He isn’t Lionel Messi, but he’s quickly filling the legendary forward’s place at Barcelona in more ways than one.

Ansu Fati is back, fully fit and firing in goals for Barcelona, and boy did they need that to happen.

A summer as difficult and dreadful for the club as any in recent memory saw them lose their talisman, accept the financial abyss they’ve plunged themselves into and face up to the reality of having to rebuild from a very, very low point in comparison to the riches and expectations they’ve had in previous campaigns - and there’s an awfully long way to go.

Barcelona sit bottom of their Champions League group, pointless after two games, and had won only three of their seven LaLiga matches prior to Sunday night’s 3-1 victory over Valencia. As bad as the results had been, some of the performances had been even worse, and the strife between levels of management hadn’t made it immediately easy to see where steps forward would come from.

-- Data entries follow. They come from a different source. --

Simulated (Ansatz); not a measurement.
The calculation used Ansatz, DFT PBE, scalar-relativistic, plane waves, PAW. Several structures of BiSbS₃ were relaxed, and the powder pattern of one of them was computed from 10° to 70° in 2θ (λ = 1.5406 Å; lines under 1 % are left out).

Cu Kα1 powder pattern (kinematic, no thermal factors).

Ansu’s return from a 323-day injury lay-off makes that path a little clearer.

He scored on his comeback match in September, off the bench against Levante, but the win over Valencia marked his first start, playing an hour and being comfortably the top performer on the pitch, showing several of the signs which make him Barcelona’s must-play star from 2021/22 onwards.

First, of course, there was the symbolic shirt: he has inherited Messi’s No10, something of a ploy from the club to show the fans the new era and the future perhaps, and there’s the fact that the supporters react to him taking possession of the ball during games in the same way they once did for the Argentinian legend.

The comparisons don’t end there - the link-up with Jordi Alba, the one-touch balls over the defence to set runners free, the slaloming run before an unerring finish into the far corner, the tremendous movement and pace to win the penalty - but, he’s still a kid. He’s not Messi and isn’t going to be, and Barcelona now have to move on from trying to replicate anything Messi-related.

Now it’s about building around Fati, and the remaining stars of the team.

The win wasn’t all about him, but most of the best bits involved him. Frenkie de Jong, too, was exceptional. Gavi, playing an important tactical role drifting left midfield off the ball and central in possession, was excellent until he tired. Philippe Coutinho came off the bench, replacing Fati on the hour mark, and was a driving force in sealing the three points.

Those are the names and faces - plus Pedri, Memphis Depay and the remarkably underrated Ronald Araujo at the back - Ronald Koeman and whoever inevitably succeeds him must look to build around, all the while enabling Fati to develop his own game and remain central to the tactical plan.

A few foundation blocks, then, are in place. Others can be added in time: Nico is another excellent young midfield prospect, Sergino Dest still improving as a versatile flank option, and so on. Presumably, Barcelona will in time be able to actually sign new players too, rather than merely adding free transfers each time they negotiate lower salaries with current squad members. A building block for the future, that.

But it will be slow going. Even after the points against Los Che, Barca sit seventh in the table, behind the likes of Osasuna and Rayo Vallecano. They have been woefully exposed in Europe, too, with brutal beatings handed out by Bayern Munich and Benfica, while failing to score a single goal.

A double-header against Dynamo Kyiv now has to be the catalyst for change on the European stage too, and with Fati back fit and ready for his first significant minutes in that competition, there’s further reason for optimism - and yet also further reason for caution.

 (Getty Images)
(Getty Images)

His contract situation must be sorted out soon, in the same way Pedri’s has been. Reports in Spain are conflicting, AS saying recently that he’d be offered a short-term extension, while El Nacional report that Jorge Mendes has rejected having a similarly massive billion-euro release clause in any new deal for his client and instead demands one which is within reach for the world’s biggest clubs, just in case Barcelona’s financial and on-pitch shambles continues.

They dare not let his deal run on. It ends in 2022 and they have an option to extend that - but in Spain, the law dictates youngsters cannot be offered longer deals and some suggestion has been that the clause to activate additional years would not be valid.

Losing Messi and then his heir apparent in successive summers on free transfers would be not just unthinkable, but hilariously inept.

Barcelona have a long road ahead back to the top, and they need Ansu Fati to light the way as he has already shown he can.